Closed mbatchkarov closed 8 years ago
@athawk81 said he would investigate this, but mentioned that with a .7 skip attribute probability, but only 4 attributes, it wouldn't be surprising if this led to some stumpy trees, so this behavior might be expected.
the ignoreAttributeProbability is set to .7 by default. Given that there are only 4 attributes, the odds that all attributes will be ignored (and tree building will cease along that branch) are good. My guess is that you are probably getting shallow trees and as a consequence are just predicting the most common class for all training instances. How about try setting it to 0 or .2 and see what happens? I'll do this myself tomorrow if i don't here back from you.
I've set that probability to 0-- see line 22 in the commit. Is there another parameter/field that needs to be set? If there is, the docs need an update.

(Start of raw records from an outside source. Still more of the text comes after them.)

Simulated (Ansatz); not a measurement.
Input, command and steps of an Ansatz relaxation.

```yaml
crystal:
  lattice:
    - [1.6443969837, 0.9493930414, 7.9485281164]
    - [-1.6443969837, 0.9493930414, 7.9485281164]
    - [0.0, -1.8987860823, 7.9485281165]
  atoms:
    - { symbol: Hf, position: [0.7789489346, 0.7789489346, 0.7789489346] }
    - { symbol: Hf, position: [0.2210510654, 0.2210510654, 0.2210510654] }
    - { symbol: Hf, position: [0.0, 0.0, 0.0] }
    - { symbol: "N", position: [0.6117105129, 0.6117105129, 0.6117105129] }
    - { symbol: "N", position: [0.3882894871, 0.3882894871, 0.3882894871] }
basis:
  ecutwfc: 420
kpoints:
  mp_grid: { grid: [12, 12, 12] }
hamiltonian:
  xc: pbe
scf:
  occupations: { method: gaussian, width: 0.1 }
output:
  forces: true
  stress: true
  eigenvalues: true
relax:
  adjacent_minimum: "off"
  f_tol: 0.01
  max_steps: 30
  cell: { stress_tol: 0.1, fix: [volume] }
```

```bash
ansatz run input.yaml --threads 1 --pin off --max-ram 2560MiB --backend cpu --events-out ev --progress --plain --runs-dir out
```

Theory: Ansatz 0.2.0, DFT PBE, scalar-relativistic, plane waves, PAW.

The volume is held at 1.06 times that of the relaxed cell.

Hey mbatchkarov, apologies for the delay. Please see the the test class quickml.supervised.classifier.randomForest.TestIrisAccuracy
on the most recent version of master. I created a random forest that gave different classifications for the different instances.
Hey, sorry it has taken me so long to get back to you. I still think the issue has not been resolved. In the first instance, please merge this pull request. In particular, I am interested in the last bit I've added, which calculates accuracy on the training set (somewhat naively). Do make any changes that you feel are appropriate, e.g.
quickml
tweak the settings of the random forest builder.
As it stands TestIrisAccuracy
is just a smoke test and doesn't have anything to do with accuracy. I'd like to TestIrisAccuracy
to be a self-contained example of how one gets good performance for the iris data as well as a test that quickml
can do that.
This is a test to demonstrate #116 has not been resolved in 9ec1c3ff24e0d9291b27c1ac563e0.
I've deliberately increased the maximum depth and number a trees in your to make sure the classifier will overfit. Despite this, it predicts
versicolor
for all instances in the training set.